The Dry Earth: Reversed Terraforming
After terraforming Mars quite a few times, I’ve now done the reverse thing: martifying our own planet. What would Earth look like without a drop of water? When all lakes, seas and oceans suddenly disappeared? Our world would become a Pale Yellow Marble, a kind of cross-over between the Moon and Mars.
Exactly how much water is there on Earth? According to recent estimates, we’re talking about 1400 million cubic kilometers. That is a cube with sides of about 1,100 kilometers. The vast majority of that amount, 97 percent, is salt water. The other three percent consists of fresh water, water ice and water vapor.
A hydrogen molecule will occasionally escape the atmosphere, but that doesn’t seem to be happening on a large scale. Although that moisture loss will probably increase if global warming continues. But even then, these are small amounts. No, this warming is alarming enough, but in the short term it mainly means that we have to deal with more instead of less water.
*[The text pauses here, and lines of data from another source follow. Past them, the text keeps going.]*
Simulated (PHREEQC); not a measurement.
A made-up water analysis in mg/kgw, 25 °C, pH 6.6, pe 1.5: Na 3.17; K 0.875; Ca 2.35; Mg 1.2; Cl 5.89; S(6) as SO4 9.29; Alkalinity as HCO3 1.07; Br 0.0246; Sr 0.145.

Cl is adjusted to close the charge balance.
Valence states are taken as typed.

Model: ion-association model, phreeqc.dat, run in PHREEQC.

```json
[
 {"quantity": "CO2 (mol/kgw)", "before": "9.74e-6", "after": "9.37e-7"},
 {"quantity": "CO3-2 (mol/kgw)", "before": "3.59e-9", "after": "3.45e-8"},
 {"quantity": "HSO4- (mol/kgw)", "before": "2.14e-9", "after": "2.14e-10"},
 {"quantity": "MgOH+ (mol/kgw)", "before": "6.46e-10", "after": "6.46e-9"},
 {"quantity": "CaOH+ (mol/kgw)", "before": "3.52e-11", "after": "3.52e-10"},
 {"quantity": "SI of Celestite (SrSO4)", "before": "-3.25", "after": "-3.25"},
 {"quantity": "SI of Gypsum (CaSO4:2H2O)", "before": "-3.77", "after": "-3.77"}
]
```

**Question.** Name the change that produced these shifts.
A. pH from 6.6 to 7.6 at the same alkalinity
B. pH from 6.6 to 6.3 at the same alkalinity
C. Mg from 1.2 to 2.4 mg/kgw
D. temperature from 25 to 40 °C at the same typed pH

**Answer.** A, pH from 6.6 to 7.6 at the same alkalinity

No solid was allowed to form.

On the other hand: sometimes planets lose a lot of water in the course of their existence. Mars, for example, once had a complete ocean in the northern hemisphere and there is nothing left of it. Why and how all that water disappeared is still a mystery. It is very speculative to assume that a somewhat clumsy technological civilization has had something to do with it, but it cannot be ruled out completely.
Let’s just say it’s a fun thought experiment, this Dry Earth. Or perhaps a nice setting for a 120-episode Netflix series about the last survivors who fight each other for life and death. And at least a nice print to put on the wall, to look at and think from time to time: it’s so good that we have water.